Page MenuHomePhabricator

Storage for mobile-html endpoint
Closed, DuplicatePublic

Description

It seems like the mobile-html endpoint is coming soon, so we need to discuss the storage for it. Judging by the name of it, it will store almost full page content in HTML, which is pretty big. Currently, mobile-sections are the second largest table in Cassandra, so obviously we will not be able to just accommodate the whole thing with the current storage capacity we have, so we will need to be creative.

Some questions:

  1. What's the rollout plan?
  2. Do we even need storage? How quick would the proposed transforms be? What's the performance numbers on it?
  3. How much of the transforms are shared between the current mobile-section endpoints and the new mobile-html endpoint? Is it possible to generate one from another much quicker than from full Parsoid HTML? This one is of the most importance. Given that the clients don't upgrade right away, we're looking into possibly many months/years of supporting both simultaneously, and storing both mobile-sections and mobile-html is prohibitively expensive.

Event Timeline

Pchelolo created this task.
bearND renamed this task from Storage for content-html endpoint to Storage for mobile-html endpoint.Jul 26 2018, 3:11 PM
bearND updated the task description. (Show Details)

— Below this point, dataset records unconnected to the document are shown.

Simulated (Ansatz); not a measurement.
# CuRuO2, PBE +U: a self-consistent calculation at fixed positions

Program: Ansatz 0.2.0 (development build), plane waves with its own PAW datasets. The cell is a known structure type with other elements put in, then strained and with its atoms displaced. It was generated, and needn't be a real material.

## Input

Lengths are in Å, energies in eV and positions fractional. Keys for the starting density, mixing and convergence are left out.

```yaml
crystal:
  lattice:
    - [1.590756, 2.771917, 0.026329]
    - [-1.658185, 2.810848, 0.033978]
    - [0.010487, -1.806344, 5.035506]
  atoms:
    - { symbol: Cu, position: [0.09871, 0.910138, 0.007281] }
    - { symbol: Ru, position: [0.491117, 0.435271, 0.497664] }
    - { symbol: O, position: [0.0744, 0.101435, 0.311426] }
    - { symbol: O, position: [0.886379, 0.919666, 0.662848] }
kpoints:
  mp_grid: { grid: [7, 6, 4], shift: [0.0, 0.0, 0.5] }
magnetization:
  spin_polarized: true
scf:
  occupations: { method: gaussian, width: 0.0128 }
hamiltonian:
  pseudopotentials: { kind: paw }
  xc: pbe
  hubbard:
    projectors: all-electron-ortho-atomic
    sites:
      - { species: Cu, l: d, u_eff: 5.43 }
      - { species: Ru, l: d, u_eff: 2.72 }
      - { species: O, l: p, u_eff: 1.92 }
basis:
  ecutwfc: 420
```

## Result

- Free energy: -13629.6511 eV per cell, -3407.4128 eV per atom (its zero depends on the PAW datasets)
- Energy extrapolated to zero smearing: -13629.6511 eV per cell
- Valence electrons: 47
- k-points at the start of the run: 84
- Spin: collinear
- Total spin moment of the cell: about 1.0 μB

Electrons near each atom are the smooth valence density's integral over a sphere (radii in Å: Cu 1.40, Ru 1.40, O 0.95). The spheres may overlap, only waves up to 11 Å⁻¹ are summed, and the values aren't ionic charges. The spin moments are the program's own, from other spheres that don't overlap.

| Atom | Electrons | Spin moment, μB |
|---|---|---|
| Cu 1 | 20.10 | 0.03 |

Renamed content-html -> mobile-html to reflect reality.

  1. Roll-out plan

I think storage needs would realistically start in September at the earliest. There is still a lot of work to be done on the Android side to adapt to this and test this out:

  • investigation to change the loading behavior in the Android app to use the new endpoint (direct HTML payload) instead of what is currently used (two step process of JSON payloads shoved over the JS bridge)
  • look into caching for offline concerns in the app. Now when saving a page for offline the app might want to also download a few other endpoints (/page/metadata, /page/references, /page/media) for the native side. We're also considering adding versioning to the CSS and JS endpoint URLs since those need to be stored in the app in a versioned fashion as well.

We might still adjust the mobile-html endpoint a bit during this phase as needed, according to feedback from app devs and designers. We'll also try to get the iOS app using the PCS endpoints.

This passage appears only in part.